Thursday, March 22, 2012

What Would Your Memoir Say?


Anytime we write anything, we have to first determine who our audience would be.  Knowing to whom you write, determines how and what we write.  I’ve read many memoirs over the past few years, and can see a difference quite easily of what audience the author wanted for their memories.  There were a few different types of memoirs I discovered.  More may exist, but these are the ones I noticed most.

1.    The General Audience – This is when the author focuses mainly on their accomplishments and the road of their life experience that brought them to that point of success. It’s quite the ‘brag’ memoir. Most celebrities are found here.
2.    The Professional Audience – This is when the author wants to impress the elite of their field by way of showing their own discoveries, talents and achievements with their professional ability. In my case it would be writing.
3.    The Specific Audience – This is when the author focuses mainly on their peers (those with the same interests), and the road of life experiences that brought them to that specific point of view, be it political, social or religious ideology. 
4.    The Intimate Audience – This is when the author focuses mainly on those they are relation with, and hope to spread understanding and enlightenment to those intimate relations, revealing the purposes behind many of their choices, and through the example of their life experiences, show how they arrived to the point of view they carry.

I’ve been asked to write a memoir for someone else, someone of prominent standing in the world, and was excited about the project, which was being written for a general, professional and specific audience.  However, I recently discovered what I truly desired was for this memoir to have been for an intimate audience. I didn’t want to showcase this person and all of their success in the world.  I wanted to tell a story that spoke of bravery, growing pains, making mistakes and learning from them, and ultimately humanizing this person – pulling them off their public platform and showing them for the frail human they were; not for them, or those in their professional community, but for their family, especially their grown children.

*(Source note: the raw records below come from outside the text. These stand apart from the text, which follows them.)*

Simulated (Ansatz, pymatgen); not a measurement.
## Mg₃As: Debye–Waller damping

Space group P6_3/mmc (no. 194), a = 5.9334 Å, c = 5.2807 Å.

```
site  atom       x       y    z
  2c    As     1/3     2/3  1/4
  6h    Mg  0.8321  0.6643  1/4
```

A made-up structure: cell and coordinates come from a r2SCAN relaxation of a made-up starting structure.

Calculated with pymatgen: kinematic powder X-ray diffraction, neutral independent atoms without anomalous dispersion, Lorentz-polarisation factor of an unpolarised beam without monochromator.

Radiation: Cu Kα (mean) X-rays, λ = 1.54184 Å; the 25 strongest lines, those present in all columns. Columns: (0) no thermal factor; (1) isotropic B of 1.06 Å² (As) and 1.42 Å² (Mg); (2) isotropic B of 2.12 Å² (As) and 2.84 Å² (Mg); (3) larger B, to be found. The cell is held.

You might ask yourself why I would have wanted to do that for this person.  The simple answer is: Because I wanted the same for myself.  I have two daughters and a son who are all young adults now.  They are making their way through this world as best they know how.  Sometimes they make good decisions and sometimes bad, just like everyone else.  They’re old enough now that our relationship needs to change, moving from me being their over-bearing, protective Mama Bear, to becoming their Rock of Safety and Acceptance.  No matter how much we try to deny it, we all strive for the acceptance of our parents, even if we hate and despise them.  The only way I can become beneficial for them, is to change the way they see me.  I will always be their mother, and they will always love me for that – even if they’re angry with me.  However, if I’m to be of any value to them as an adult, they need to see me as an individual, someone who’s lived a life just as they’re living now, someone who has made mistakes and learned to get back up, someone who has had fears of their own and learned to face them.  I need them to see me as a person of my own, not just their mother.  I need to become human to them.  I was once a little girl with hopes and fears; a teenager with angst and dreams; a young woman trying to make her way in this world the best I knew how, and then a mother, a woman of a professional career, and now a woman chasing her dreams.   If my young adult children can see that I’m just as fallible, scared, weak, strong, determined, and capable of failure as I strive for success, then that is a good thing.  Not that they can see they are either better or worse than me, but that we both stand on common ground in this world – as equals.  I’m not their judge, jury and executioner in their quest to become independent adults.  I can let go of the reins I’ve had to use in raising them (pulling them up, pushing them on, pulling them back), but I’d want them to know they don’t have to walk alone.  THAT would be the memoir I’d write. 

What about you? Who would you write your memoir for?  What would your memoir say and why?